Record basics
- Album name: Leftover Wine
- Artist name: Melanie
- Year: 1970
- Number of discs: one
- Label: Buddah Records
- Collection: Brenner / Gessner
- Distinguishing characteristics: RMP / ΤΕΦ is written on the album sleeve[1]
- Buy it on Amazon: $39.97
My review
Level of familiarity before listening
I’m not familiar with this record, but I’ve previously reviewed two others by Melanie:
- Affectionately Melanie (1969): 4/5
- Candles in the Rain (1970): 4/5
What I expected
The album cover says, “Recorded live at Margie’s birthday party.” I don’t know who Margie was (or is), but I guess that means it will be Melanie doing folk rock in concert.
What it was actually like
Based on the song Happy Birthday, it seems that Margie’s name is pronounced with a hard G, which is clearly psychopathic. Also, I hope Margie was not upset with this performance, since most of the songs seemed pretty serious for a birthday party: the style was quite spare, with just guitar and voice.
Anyway, Melanie’s voice still reminded me of Joanna Newsom’s, but at other times it really soared, like in The Saddest Thing and the title track Leftover Wine. I also did not know until listening to Leftover Wine that Melanie’s speaking voice had a rather strong Queens accent!
When reviewing Affectionately Melanie I wrote:
Beautiful People is the song that Melanie got famous for performing at Woodstock, and I thought it was fine, but I’m not such a fan of it.
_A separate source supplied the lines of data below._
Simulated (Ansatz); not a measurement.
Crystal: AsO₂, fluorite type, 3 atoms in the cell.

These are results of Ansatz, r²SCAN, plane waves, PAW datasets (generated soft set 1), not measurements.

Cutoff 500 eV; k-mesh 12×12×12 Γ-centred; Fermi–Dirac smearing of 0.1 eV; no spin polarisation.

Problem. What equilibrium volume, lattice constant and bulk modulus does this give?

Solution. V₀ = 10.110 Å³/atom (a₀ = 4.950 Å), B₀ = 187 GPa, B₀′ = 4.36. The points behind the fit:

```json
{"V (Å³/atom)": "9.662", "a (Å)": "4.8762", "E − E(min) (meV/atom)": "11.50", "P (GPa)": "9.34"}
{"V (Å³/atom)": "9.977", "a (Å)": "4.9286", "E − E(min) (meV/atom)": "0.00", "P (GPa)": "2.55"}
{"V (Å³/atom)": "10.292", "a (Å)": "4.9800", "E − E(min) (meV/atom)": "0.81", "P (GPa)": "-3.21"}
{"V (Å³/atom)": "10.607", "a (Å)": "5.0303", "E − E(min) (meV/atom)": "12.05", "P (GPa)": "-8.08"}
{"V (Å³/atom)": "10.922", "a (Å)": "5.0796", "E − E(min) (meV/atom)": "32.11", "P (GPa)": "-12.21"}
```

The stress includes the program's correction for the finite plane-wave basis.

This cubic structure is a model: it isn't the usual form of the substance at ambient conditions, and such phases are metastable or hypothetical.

It was still fine, as was Uptown Down, also from that record.
Her line in Animal Crackers about eating the animal crackers so that children would not starve in Europe was so fascinating to me because, when I was growing up, it was the children in Africa who could be protected from starvation only if I finished my meal, and I knew it had been the children in either China or India, or both, at other times (Melanie was born in 1947, so when she was growing up, starvation in Europe was still a very real threat).
Animal Crackers also had a cute Alice’s Restaurant shoutout, and I took note because I had already noted that she and Arlo Guthrie had both performed at Woodstock.
I Don’t Eat Animals was the most obnoxious song. Even 50 years ago (and even 100 years ago), those people had that reputation.
The song Psychotherapy was definitely the weirdest song on the record by far, and one of the weirder songs out of the 306 records that I’ve reviewed to date. It was an ode to Freud, but sung to the melody of Battle Hymn of the Republic (which itself is sung to the melody of John Brown’s Body), some of the creepiest and most disturbing music ever to become popular, and it immediately brought me back to that morning in March 2019 when I visited the largest electronics store in the world, Yodobashi in Akihabara, Tokyo, and realized that
its theme song was sung to the very same melody (in that context, I described it as “both disorienting and highly charming”).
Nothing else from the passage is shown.